Student affairs graduate named to national association professional group

Jaelyn CoatesJaelyn Coates, a May 2017 graduate of Colorado State University’s student affairs in higher education master’s degree program, was recently honored as a member of the first cohort of National Association of Student Personnel Administrators NOW Professionals for her work pertaining to the NASPA core value of inclusion.

‘One of the best decisions’

Student affairs and activism have always been an important part of Coates’ life. Growing up on the East Coast and attending the University of North Carolina Chapel Hill for her bachelor’s degree, Coates was heavily involved on campus her junior and senior years. Her activism work led her to connect with mentors who urged her to consider a career in student affairs in higher education.

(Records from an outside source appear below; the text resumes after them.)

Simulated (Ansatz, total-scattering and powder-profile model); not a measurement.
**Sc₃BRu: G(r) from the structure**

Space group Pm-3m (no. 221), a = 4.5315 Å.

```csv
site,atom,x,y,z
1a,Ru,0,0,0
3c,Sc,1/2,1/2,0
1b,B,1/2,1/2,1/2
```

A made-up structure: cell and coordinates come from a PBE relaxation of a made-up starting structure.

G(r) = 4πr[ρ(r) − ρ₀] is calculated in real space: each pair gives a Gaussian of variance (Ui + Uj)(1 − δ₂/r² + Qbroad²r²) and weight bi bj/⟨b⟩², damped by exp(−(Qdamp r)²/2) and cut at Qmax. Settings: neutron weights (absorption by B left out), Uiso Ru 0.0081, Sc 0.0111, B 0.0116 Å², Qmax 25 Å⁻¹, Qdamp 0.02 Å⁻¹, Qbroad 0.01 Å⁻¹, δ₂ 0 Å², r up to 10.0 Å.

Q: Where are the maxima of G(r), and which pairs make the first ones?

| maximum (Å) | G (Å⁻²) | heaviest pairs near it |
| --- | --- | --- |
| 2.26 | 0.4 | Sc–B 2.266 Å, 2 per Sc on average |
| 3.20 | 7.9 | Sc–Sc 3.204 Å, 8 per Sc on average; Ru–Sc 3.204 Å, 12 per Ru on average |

Coates was unaware that a career in student affairs, which could include her interests of equity and social justice, even existed. Her mentors encouraged her to apply to the SAHE program at CSU. Once accepted into the program, Coates packed up and moved halfway across the country.

“It’s one of the best decisions that I’ve ever made. I’m excited and passionate about working with underrepresented students,” Coates said. “I really believe higher education should be a space grounded in equity and social justice. Making connections with students struggling to find a space for themselves as they navigate their journey is really important to me.”

A blend of activism and student affairs

Part of CSU’s School of Education, the SAHE program was a good fit for Coates, as it helped her to begin a career that mirrored her respected mentors. Coates enjoyed being engaged in activism during her time as an undergraduate, and felt she gained a unique perspective on the challenges facing college administrators, particularly around transparency.

Coates has enjoyed her time in the SAHE program because it allowed her to combine her interests in activism and taught her the inner workings of a university, so when needed, conversations regarding changes can be better understood by both parties.

Gaining professional experience

Jaelyn Coates speaking at TedxCSU in 2017

As a SAHE student, Coates earned an assistantship with CSU’s Parent and Family Programs and Vice President for Student Affairs office. She’s been involved with both the Black/African American Cultural Center and Fraternity and Sorority Life on campus, participated on panels, is a member of the First-Generation University Initiative committee, and co-coordinates the NASPA Undergraduate Fellows Program.

Coates gave a Ted Talk at TEDxCSU in 2017, an event she never thought that she’d be involved in, after a push from a friend led her to apply. The experience, she said, was enjoyable and gave her the confidence to feel proud of the ideas she has to share. 2018 has been a busy year for Coates, as she participated in the Global Perspectives course in SAHE and led the charge for the annual Martin Luther King Day community march in Fort Collins.

“I think for me, personally, I appreciated this opportunity,” Coates said. “In social justice movements, women of color are often doing a lot of work but aren’t necessarily in the front giving the message.”

‘We’re doing things now’

Following her recent graduation, Coates accepted a position in the Summer Session office at the University of California, Santa Cruz. There, she’ll be working with first-year, transfer, international, and high school students who come to campus for a summer academy program; she’ll help these students build community and adjust to life on campus while taking classes.

As for being part of the inaugural cohort of NASPA Now Professionals, Coates says she’s honored to have been selected.

“It was really cool to be nominated in the first place,” she said.  “What really resonated with the idea of being a NASPA Now Professional was that we’re doing things now — not waiting to do things when we’re more seasoned in the field. To know people are already hearing what I have to say is really cool.”

The School of Education is part of CSU’s College of Health and Human Sciences.